SAP's license measurement
Couldn't the existing SAP customer also say: What do I care? SAP will come to measure the license and then we'll know what's going on - right?
Florian Ascherl, KPMG: Of course, existing SAP customers can wait until the annual SAP survey is due. However, this primarily represents a self-disclosure about software usage.
SAP undoubtedly offers extremely helpful tools for gaining transparency about one's own usage - provided the appropriate knowledge is available. But launching the USMM or LAW/LAW2 once a year is not, in my opinion, in the spirit of sustainable license management.
Rather, these functionalities, or at least the underlying usage information, should form a basic component of the necessary transparency, compliance and optimization checks of the license management organization, taking into account the knowledge of one's own usage rights.
The following still applies: The customer is responsible for compliance with the license terms.
So waiting is counterproductive?
Ascherl: Should customers wait and settle for the survey results, important insights cannot be gained and interpreted from a license management perspective. Both overlicensing and underlicensing are usually the logical consequence - both are avoidable.
Whether for IBM, Microsoft, Oracle, SAP or any other vendor, impending loss provisions and unplanned spending on software due to lack of visibility and governance processes is an unattractive and, given today's capabilities, an unnecessary consequence in any case.
It is therefore always advisable to keep track of acquired usage rights, changes in these in the case of deferred license purchases, and usage quantities.
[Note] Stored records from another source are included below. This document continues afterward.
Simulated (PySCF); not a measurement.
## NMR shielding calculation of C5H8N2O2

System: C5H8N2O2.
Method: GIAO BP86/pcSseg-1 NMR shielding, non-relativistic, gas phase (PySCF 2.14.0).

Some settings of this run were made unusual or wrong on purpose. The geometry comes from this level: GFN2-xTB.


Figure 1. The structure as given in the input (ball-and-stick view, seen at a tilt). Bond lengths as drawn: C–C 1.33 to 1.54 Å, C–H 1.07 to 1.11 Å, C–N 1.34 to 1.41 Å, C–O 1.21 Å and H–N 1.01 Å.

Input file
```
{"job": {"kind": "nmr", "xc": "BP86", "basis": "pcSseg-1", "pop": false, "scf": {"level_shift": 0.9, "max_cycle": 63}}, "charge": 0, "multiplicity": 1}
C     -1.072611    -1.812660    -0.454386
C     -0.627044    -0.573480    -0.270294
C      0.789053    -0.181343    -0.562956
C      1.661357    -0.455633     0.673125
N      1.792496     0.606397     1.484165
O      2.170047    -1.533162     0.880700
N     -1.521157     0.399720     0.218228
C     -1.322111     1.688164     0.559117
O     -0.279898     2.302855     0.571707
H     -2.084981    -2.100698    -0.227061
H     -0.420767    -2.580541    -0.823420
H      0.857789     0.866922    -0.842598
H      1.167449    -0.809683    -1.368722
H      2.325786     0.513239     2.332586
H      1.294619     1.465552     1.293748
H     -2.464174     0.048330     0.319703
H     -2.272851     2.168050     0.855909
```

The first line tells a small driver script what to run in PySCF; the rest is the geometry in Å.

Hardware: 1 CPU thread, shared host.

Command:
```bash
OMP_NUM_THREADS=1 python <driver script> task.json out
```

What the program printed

What are the pitfalls for existing SAP customers in the LAW, License Administration Workbench?
Ascherl: Based on our experience, we have learned that many SAP customers struggle with the results of the measurement. In many cases, customers do not find themselves in the numbers and do not understand how to read the documented usage, on the basis of which SAP creates an invoice or the statement of potential mislicensing or underlicensing.
Who needs to take action here?
Ascherl: In fact, I do not attribute the responsibility here to SAP, which is one of the few known licensors to proactively provide surveying tools. If customers are not able to collect this or similar information even during the year for planning, reporting and budgeting purposes, this is not SAP's responsibility.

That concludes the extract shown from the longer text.